Hell hath no fury like a superpower in decline
The U.S. leadership must have set some kind of new record in managing to personally insult the leadership of the two other great powers of the world within 48 hours of each other in these early days of Biden administration foreign policy. Almost as if they were graduates of “The Donald Trump Charm School.”
It is simply astonishing that in approaching a new course of relations with Russia, President Biden should have called Vladimir Putin “a killer” and lacking “a soul.”
It is similarly astonishing to have chosen an important opening moment in our delicate relationship with China to employ derogatory language. Did Blinken believe that flashing testosterone at the first high-level meeting of Beijing’s foreign policy leadership would help achieve the diplomatic goals Washington seeks? One wonders who the secretary of state was trying to impress — Beijing or a U.S. domestic audience?
The United States undoubtedly has its own grievances towards China, and China likewise possesses many grievances towards the United States. But surely this name-calling and accusatory language are immature and counterproductive in terms of future U.S.-China or, for that matter, China-Russian relations.

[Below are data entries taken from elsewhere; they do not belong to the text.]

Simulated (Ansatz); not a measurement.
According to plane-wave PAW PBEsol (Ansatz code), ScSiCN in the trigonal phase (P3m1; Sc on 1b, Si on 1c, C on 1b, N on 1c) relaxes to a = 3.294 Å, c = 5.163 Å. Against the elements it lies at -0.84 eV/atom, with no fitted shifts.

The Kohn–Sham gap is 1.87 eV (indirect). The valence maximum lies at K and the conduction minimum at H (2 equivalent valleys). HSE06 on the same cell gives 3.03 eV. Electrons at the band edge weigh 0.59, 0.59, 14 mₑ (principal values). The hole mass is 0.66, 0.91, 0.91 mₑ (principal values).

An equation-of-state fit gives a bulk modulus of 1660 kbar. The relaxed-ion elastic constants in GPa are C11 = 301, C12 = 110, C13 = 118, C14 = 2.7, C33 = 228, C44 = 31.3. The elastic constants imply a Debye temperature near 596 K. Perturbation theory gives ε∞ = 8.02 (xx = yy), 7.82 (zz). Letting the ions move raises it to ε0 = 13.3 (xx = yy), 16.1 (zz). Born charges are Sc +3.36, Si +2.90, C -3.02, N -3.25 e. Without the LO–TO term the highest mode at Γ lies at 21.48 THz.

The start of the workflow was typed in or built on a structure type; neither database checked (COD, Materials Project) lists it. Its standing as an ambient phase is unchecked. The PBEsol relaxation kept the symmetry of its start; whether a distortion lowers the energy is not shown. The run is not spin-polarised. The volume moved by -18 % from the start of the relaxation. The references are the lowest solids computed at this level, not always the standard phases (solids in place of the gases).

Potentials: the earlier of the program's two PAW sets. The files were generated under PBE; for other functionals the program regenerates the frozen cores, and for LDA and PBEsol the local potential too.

And what message do these events send to other world leaders? It raises serious questions about the professionalism and vision of the new administration’s leadership as to whether Washington is any longer responsible or capable of the “global leadership” about which it talks so incessantly.
When both the U.S. president and his secretary of state seem to have chosen such ill-considered approaches to Russia and China, it certainly will make many other countries quite hesitant to sign on to an American vision and style of global leadership.
The degree of hypocrisy about “killing” or “foreign interference” is likewise disturbing if not myopic. U.S. policies over the past 20 years or more have shown a great willingness to kill in great quantity in a failing effort to achieve political goals that have stunningly failed in nearly every case. Consider the hundreds of thousands of Iraqi, Syrian, Somali, Libyan, Iranian, Afghan, and Pakistani civilians who are perceived as little more than “collateral damage” in endless U.S. military interventions. Not to mention American assassinations of high-level foreign officials such as Iranian General Qassem Soleimani who also happened to be perhaps the most revered public official in Iran.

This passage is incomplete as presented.